• Banno
    23.1k
    At best God made stuff for us to count. The counting is our own doing.
  • Wayfarer
    20.6k
    Maths is predictive, though. It enables not only counting, but discovery of things otherwise unknowable. Much of modern science is an illustation of just that, as pointed out by Eugene Wigner in his influential essay Unreasonable Effectiveness of Mathematics in the Natural Sciences.

    Anyway, the point I was making was in response to the rhetorical question 'what could be "outside" of the Universe, as the Universe is by definition everything'. The OP falls into the trap of believing that whatever is real must be spatially located. So I was making the rhetorical counterpoint that such things as conceptual or abstract objects such as number are not located anywhere, they're not 'in' the Universe, either.
  • Banno
    23.1k
    We come up with a way of describing the world and Eugene Wigner complains that describing the world seems unreasonable... It just seems a bit churlish.
  • Wayfarer
    20.6k
    perhaps he understands something we don't. He did after all win the Nobel Prize for atomic physics.
  • Banno
    23.1k
    Meh. Bob Dylan got one fo them Nobel things, for writing "How many times?"

    And Obama got one for being elected.

    Now I don't hold with that Platonic Forms stuff, but it's a good topic. Care to start a thread on the article? Have you a link?

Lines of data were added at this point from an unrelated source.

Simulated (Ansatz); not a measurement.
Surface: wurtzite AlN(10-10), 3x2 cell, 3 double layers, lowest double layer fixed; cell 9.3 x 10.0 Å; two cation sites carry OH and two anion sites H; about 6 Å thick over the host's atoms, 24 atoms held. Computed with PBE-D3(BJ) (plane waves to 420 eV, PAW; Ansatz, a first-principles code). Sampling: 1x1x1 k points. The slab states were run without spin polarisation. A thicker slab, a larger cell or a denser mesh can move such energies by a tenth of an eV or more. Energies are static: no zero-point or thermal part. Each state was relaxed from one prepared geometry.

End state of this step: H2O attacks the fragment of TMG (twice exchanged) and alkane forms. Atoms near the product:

    Your rejection of the assumption in the OP looks quite right. Although I'm not sure numbers are real - except for real numbers.
  • Wayfarer
    20.6k
    Now I don't hold with that Platonic Forms stuff, but it's a good topic. Care to start a thread on the article? Have you a link?Banno

    I do, as a matter of fact. I’ve even started the draft. Tomorrow.
  • Banno
    23.1k
    Tomorrow.
  • Wayfarer
    20.6k
    No promises.
  • 180 Proof
    14k
    Although I'm not sure numbers are real - except for real numbers.Banno
    :smirk:
  • synthesis
    933
    One argument I have heard from Franz Liszt is that God exists outside of time, however for that to be the case, a God would have to be outside of the whole universe, which seems scientifically impossible given that nothing is outside of the universe by definition.scientia de summis

    In order to understand what is being said, consider the notion that is science that does not exist (in any real way). When you brush this abstraction aside, then all things become possible.
  • counterpunch
    1.6k
    My intuition suggests intuition is useless, because time as I experience it, is not what time actually is. Time is very strange. We can observe time dilation for fast-moving objects, and gravitational time dilation for objects caught in extreme gravitational fields. We then ask about the age of the universe! Even cross referencing stellar evolution, the cosmic microwave background and expansion - only gives us a relative measure of the age of the universe; relative to how time passes for us! But does time pass at the same rate for other objects in the universe? It seems unlikely to me, that the universe is of a uniform age! Consequently, I imagine, that if you could build a time machine, and travel back in time toward the big bang, you'd never get there. It would be like approaching the speed of light - only you'd get slower and slower, like a clock falling into a black hole!
  • Olivier5
    6.2k
    Where is the number 7 located?Wayfarer

    It's usually placed between 6 and 8. :razz:
  • Heracloitus
    487
    on the numberline, yes. Where is the numberline located?
  • Olivier5
    6.2k
    Where is the numberline located?emancipate

    I seem to have one on top of my keyboard. :-)
  • 3017amen
    3.1k
    The answer to the question of origin of the universe is "Mystery created it" or "Mystery caused it" or "Mystery did it", which only begs the question and does not answer it.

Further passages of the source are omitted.